The Secret Life of Walter Mitty
Direction
Cinematography
Acting
Screenplay
Score
4.0Overall Score

Based on the novel of the same name by James Thurber, The Secret Life of Walter Mitty is the story of a mild mannered hard-working man who tends to drift off into another world, which is filled with adventure and heroism. The last time Stiller got behind the camera was the hit and miss Tropic Thunder in 2008 and in honesty he hasn’t really done much in front of the camera for quite some time either so it’s fair to go in with low expectations. You’ll be glad to know though, that he delivers in front of and behind the camera with a heart-warming tale of adventure and blossoming love.

Walter Mitty (Stiller) works for Life magazine, in the negatives for photography department, but the magazine is going digital and in so doing must cut jobs as part of the reorganisation. Adding to Walter’s problem’s is the fact the he is a regular daydreamer, which the assessors notice very quickly. When Walter is tasked with providing a photo by famous photographer Sean O’Connell (Penn) for the final cover of the magazine he cannot locate it and is forced to go on a real life adventure in order to track him down and ensure his department closes on a high. In order to achieve success Walter must go way outside his comfort zone and also hope that his efforts attract the attention of new girl in the office Cheryl (Wiig).

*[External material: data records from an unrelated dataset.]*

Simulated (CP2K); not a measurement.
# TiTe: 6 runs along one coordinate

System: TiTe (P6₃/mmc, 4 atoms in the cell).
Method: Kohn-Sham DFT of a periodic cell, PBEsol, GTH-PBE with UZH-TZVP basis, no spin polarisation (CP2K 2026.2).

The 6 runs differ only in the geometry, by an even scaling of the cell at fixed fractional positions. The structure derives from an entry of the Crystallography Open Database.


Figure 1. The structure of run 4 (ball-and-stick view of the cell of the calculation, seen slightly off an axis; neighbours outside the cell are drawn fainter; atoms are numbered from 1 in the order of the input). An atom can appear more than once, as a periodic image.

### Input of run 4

The premise may seem silly and it easily could have fallen flat on its face, but this is one of the best-realised ideas you are likely to see on screen for a while. The beauty in the whole endeavour is making Walter such a fantastic person that you will be fighting for him from the off and Stiller plays the part perfectly. Wiig is just lovely as the selfless single mother and Scott is genuinely dickish as the douchebag company assessor that you expect he would be. Topping it all off is some absolutely stunning on location footage, Iceland in particular, and a perfectly put together soundtrack as Walter adventures across the world searching for more than just the picture.

Good fun and heartwarming, there isn’t a soul in the world who won’t like this movie as Stiller delivers what is undoubtedly the most intelligent and mature work he as ever done.